Vicat Reports 3.3% Revenue Growth in 2025 and Confirms 20% EBITDA Margin
On Tuesday, the cement group Vicat released its annual results for 2025, showing a moderate revenue increase to EUR 3,854 million and a stable EBITDA margin of 20%, achieved in a complex international context marked by unfavorable exchange rate effects.
Financial Performance and Regional Highlights
Vicat Group recorded consolidated revenues of EUR 3,854 million in 2025, up by 3.3% on a constant scope and exchange rate basis. This growth accelerated progressively throughout the year, reaching 8.1% in the fourth quarter. On a reported basis, revenue saw a limited decline of 0.8%, impacted by unfavorable exchange rate effects. The Group's EBITDA amounted to EUR 771 million, up 3.7% on a constant scope and exchange rate basis, aligning with the guidance of 2% to 5% announced in July 2025. This performance stems from strong growth in the Mediterranean and Brazil, improvements in Switzerland and Africa, and stabilization in France, despite a significant slowdown in the United States. The EBITDA margin of the group stands at 20.0%, nearly stable compared to 2024. In reported terms, EBITDA shows a slight contraction of 1.6%, including an unfavorable exchange rate effect of EUR 46 million and a positive scope effect of EUR 4 million. The operating EBIT reached EUR 445 million, down 2.7% in 2025, with a margin contraction of 30 basis points.
Net Results and Financial Health
The consolidated net income reached EUR 307 million, up 11.9% on a constant scope and exchange rate basis and 5.7% on a reported basis. The net margin stands at 8.0%, progressing by 50 basis points. This improvement particularly reflects the decrease in the cost of net financial debt, improved by EUR 23 million due to the reduction in average debt volume and lower interest rates. The financial result amounted to EUR 55 million in 2025, improving by EUR 17 million compared to 2024. The apparent tax rate is set at 28.0%, significantly higher than in 2024 (24.7%), reflecting the increase in ordinary profit before tax and non-recurring items. For the third consecutive year, the group delivered strong free cash flow generation of EUR 324 million in 2025, down from EUR 373 million in 2024, mainly due to unfavorable exchange rate effects and non-recurring items in the second half. Net industrial investments disbursed amounted to EUR 299 million, down from EUR 320 million in 2024. Net financial debt decreased by EUR 85 million year-on-year, and the leverage ratio stood at 1.49x versus 1.58x as of December 31, 2024.

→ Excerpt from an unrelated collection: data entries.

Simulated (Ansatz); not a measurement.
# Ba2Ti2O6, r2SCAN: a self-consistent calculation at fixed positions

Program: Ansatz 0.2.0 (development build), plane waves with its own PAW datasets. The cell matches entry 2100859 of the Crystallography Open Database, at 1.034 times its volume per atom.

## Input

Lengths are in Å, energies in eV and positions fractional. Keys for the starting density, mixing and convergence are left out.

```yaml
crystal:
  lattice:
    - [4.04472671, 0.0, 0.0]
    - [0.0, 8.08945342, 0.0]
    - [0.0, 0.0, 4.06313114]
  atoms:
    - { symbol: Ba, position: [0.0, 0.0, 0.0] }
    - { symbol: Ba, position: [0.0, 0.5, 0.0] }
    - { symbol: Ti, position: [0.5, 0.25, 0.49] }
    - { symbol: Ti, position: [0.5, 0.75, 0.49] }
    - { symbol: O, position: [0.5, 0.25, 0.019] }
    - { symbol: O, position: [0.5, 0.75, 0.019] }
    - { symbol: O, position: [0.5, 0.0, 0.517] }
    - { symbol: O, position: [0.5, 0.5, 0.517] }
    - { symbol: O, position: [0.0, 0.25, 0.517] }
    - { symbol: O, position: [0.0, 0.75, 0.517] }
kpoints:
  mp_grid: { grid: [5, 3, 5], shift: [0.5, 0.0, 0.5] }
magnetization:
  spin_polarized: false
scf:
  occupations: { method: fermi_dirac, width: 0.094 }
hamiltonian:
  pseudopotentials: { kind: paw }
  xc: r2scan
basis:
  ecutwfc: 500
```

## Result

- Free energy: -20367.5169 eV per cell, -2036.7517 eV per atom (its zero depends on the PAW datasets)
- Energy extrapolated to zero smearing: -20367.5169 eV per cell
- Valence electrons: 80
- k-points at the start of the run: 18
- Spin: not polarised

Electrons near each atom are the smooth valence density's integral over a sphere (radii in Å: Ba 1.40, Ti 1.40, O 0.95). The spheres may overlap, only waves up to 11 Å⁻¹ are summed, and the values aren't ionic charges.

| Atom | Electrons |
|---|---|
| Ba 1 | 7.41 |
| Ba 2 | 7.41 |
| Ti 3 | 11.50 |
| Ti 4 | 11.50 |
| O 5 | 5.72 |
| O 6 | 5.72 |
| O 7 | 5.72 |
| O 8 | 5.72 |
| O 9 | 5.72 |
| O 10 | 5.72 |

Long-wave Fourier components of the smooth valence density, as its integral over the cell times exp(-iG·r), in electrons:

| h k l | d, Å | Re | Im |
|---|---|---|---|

Climate Performance and Future Outlook
The group's climate performance in 2025 is characterized by progress across all indicators. The rate of alternative fuels, increasing for the fifth consecutive year, corresponds to 1.7 million tons of alternative fuels consumed, replacing 1.2 million tons of coal. In France, the reduction of the clinker factor below the 80% threshold and the increase in the substitution rate to over 70% contributed to the reduction of specific emissions in Europe. The VAIA project, awarded on February 12, 2026, the GPID grant by the French government, continues the public support obtained after being selected by the European Innovation Fund program in November 2025. In total, the group has been selected for EUR 340 million in grants for an estimated investment of EUR 700 million excluding grants. For the fiscal year 2025, the Board of Directors will propose to the next general meeting a dividend of EUR 2.0 per share, stable compared to 2024 and implying a yield of 2.6%. Vicat Group stands out with a stable and predictable distribution policy, its dividend having never been lowered over the past 30 years.